Everyday we see ads that try to sell us on a products FAB (Features, Advantages and Benefits). Maybe what we should be concentrating on is telling people what other people prefer? In fact, a UCLA professor did a study and dramatically changed the outcomes by a changing the message to be “inclusive” more than “exclusive.”

Noah Goldstein has a Ph.D. in social psychology. He teaches at the prestigious Anderson School of Management at UCLA and tosses around esoteric terms like “injunctive norm.” But today he’s talking hotel towels.

Noah Goldstein: There are these signs in hotels that ask people to reuse their towels to help save the environment.

That’s the standard environmental appeal. The Ph.D.s thought they could do better.

Goldstein: A second one that we created specifically informed guests that the majority of others did reuse their towels sometime during their stay.

The result of that message? Twenty-six percent more recycling. And when Goldstein and his colleagues tweaked the sign further to say the majority of guests in that particular room had re-used their dirty towels, recycling improved 33 percent. Goldstein says it’s an adaptive, herd-like response.

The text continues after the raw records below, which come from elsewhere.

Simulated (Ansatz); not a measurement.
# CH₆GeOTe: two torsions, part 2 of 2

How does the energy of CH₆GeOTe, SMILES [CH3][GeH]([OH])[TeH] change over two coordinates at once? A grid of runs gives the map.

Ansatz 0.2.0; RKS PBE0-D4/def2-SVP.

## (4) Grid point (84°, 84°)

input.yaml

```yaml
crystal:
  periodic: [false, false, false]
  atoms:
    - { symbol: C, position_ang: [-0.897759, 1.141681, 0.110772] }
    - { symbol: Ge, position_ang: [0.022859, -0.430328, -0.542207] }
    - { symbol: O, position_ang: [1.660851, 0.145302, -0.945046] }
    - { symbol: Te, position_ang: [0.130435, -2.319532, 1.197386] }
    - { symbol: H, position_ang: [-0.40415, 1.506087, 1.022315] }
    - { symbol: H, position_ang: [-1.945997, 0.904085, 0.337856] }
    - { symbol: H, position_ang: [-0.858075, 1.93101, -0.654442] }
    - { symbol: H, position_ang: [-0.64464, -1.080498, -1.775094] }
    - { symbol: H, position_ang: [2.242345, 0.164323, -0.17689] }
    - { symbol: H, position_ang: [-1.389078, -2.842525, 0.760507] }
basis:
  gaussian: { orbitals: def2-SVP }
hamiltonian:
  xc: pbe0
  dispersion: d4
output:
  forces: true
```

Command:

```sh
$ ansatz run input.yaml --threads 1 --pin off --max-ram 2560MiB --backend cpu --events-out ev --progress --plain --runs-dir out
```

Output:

Marketplace: Peer pressure pushes people to go green.

Even though “average” means a majority of people, 95% of people will tell you they are above average- and when people are given a choice between trusting professional reviewer or someone they don’t know who they think is just like them- we’re seeing a movement to trusting the “untrained joe.”

Social media, which connects people in even more random ways than was previously possible is driving this change in consumer behavior.